Overcoming a personal financial crisis.
There are many ways we can choose to voluntarily create debt for ourselves. These include spending on credit cards, arranging finance to buy a new car and, of course, taking out a mortgage to buy your home.
We’ve come to accept these different forms of debt as an inevitable part of our lives. They are convenient as they allow us to pay for larger items in manageable chunks and, with the proper management, they don’t need to be a problem.
However, life is rarely straightforward. Regardless of how much you plan, the unexpected happens and you suddenly find yourself facing a personal financial crisis. What could you do to overcome this if it is happening to you?
The different causes of debt.
Unfortunately, finding yourself in more debt than you can comfortably handle is very easy and not always in your control.
You or a member of your family may have suffered a serious illness, your business suffers a downturn, your hours may have been cut or you’ve been faced with redundancy.
If you are already a homeowner, interest rates and inflation may rapidly increase, your home falls into negative equity or you are unable to sell due to unforeseen circumstances. You may have had to bail out other family members who are struggling or alternatively, it could be that your own spending habits have crept up to exceed your income.
However the debt has been created, it’s never a comfortable feeling but, the good news is that it is never insurmountable either. The trick is not to bury your head in the sand and hope it will go away. Taking action is the only solution to bringing things back under control. However, beware as the type of action you take is crucial to improving your finances or making them much worse.
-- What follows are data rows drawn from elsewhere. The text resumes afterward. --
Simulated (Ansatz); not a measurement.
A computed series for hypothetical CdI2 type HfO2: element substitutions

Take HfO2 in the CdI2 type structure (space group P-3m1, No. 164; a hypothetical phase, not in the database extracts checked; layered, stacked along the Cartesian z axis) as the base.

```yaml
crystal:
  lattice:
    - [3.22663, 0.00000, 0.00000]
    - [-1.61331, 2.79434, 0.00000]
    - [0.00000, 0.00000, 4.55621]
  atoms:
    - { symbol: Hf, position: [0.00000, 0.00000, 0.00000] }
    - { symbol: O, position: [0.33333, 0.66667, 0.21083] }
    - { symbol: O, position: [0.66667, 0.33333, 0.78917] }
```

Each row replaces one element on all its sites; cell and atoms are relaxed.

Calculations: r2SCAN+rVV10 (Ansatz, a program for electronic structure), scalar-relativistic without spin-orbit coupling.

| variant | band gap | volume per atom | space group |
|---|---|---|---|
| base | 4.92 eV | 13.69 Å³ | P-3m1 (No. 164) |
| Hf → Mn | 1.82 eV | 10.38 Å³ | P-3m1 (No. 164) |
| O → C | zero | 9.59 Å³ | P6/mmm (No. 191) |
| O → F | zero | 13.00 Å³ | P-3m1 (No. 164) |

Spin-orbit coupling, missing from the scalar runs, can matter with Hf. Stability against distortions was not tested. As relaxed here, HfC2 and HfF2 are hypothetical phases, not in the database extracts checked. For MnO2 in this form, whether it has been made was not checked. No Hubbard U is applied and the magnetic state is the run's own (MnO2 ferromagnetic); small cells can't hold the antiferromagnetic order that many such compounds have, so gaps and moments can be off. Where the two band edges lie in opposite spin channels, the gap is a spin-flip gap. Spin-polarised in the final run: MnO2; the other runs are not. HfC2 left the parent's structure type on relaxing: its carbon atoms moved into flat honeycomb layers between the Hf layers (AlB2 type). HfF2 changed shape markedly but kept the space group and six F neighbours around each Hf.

The temptation of short-term solutions.
Initially, many people turn to short-term or pay-day loans and overdrafts etc., to help buy some time and create a financial buffer. In some cases, these stop-gaps can offer an effective solution but for others, it’s a different story.
What was supposed to ease the problem can make it worse because of exceptionally high-interest rates and an inability to keep pace with the repayments. Missed payments and defaults can then affect your credit rating and suddenly, in the eyes of your bank, mortgage lender and other creditors, you have become an increased risk. The penalty for this is even more expensive loans in the future and, finally, refusal of further credit.
What are the consequences if you do nothing?
First of all, never ignore your finances. People who find themselves feeling overwhelmed by debt very often suffer sleepless nights or even illness. Avoidable stress is caused by refusing to open letters from the bank, credit companies or even the tax office and then worrying about what they might say. If this sounds familiar, at some point you’ll be faced with two choices:
- Take control yourself before facing legal consequences.
- Have control taken away and face legal consequences.
Taking control yourself could take the form of contacting an organisation that specialises in helping people overcome the debt challenge. These include:
As well as offering moral support, they can advise you about Debt Management Plans or other methods of reducing the amount of debt you have.
Taking control could also include contacting a professionally certified financial planner for advice on budgeting, saving and investments. If it’s advice you need on improving your credit rating or reducing your outgoings by remortgaging, speak to us here at Deal Direct on 0800 048 8828.
What steps can you take today to tackle debt?
Firstly, make your debts a priority and list the ones that will have the most serious impact if you don’t pay them. These include:
- your mortgage or rent
- tax, including VAT and council tax
- gas and electricity
- any fines from the courts
Secondly, make a list of your other debts that may include store or credit cards, unsecured personal loans and overdrafts.
Thirdly, assess any savings or investments you may have and consider using these to help pay your debts. Savings are always advisable; however, the interest rates earned on them are less than the interest rates charged on outstanding debt so use this money wisely.
Next, contact your creditors and tell them about your circumstances. If a company is in the business of loans or credit and they are reputable, they are also in the business of helping people through their financial difficulties. Don’t assume they won’t want to know because it’s good business practice to be as understanding as possible. The last thing they want is to lose your future business once you are back on your feet.
Taking back control.
Getting a clear picture of your finances is the best way to regain control. Having listed your debts, the next step on the path is to get a proper overview of your incomings and outgoings. Use your bank statement to total what you have coming in on a monthly basis versus what’s being spent.
Having this information can help you decide your next move.
It could be immediately obvious to you where unnecessary overspends are happening and how you can cut back. You can use this information to create a budget that helps to bring spending down. You could also shop around for better deals on everything from your mortgage and car insurance to your phone charges. It takes time but there are a number of services available to help you. With remortgages, for example, you could use our online calculator that would give you an idea of how much you could save within just a couple of minutes.
Having worked out your budget and where any savings can be made, you could then use this money to begin paying off your debts. Having paid your mortgage or rent, you can then turn your attention to your credit cards etc. Paying off the one with the least outstanding sum on it first will give you a psychological boost by quickly ticking that off your list.
The light at the end of the tunnel.
Options are always available and once you’ve come through the other side of debt, a good thing is that you can use what you’ve learned in the future. While expert advice and assistance are available to help you bounce back from financial adversity, you can continue to help yourself by shopping around, making sure your payments are made on time and keeping a watchful eye on your credit rating.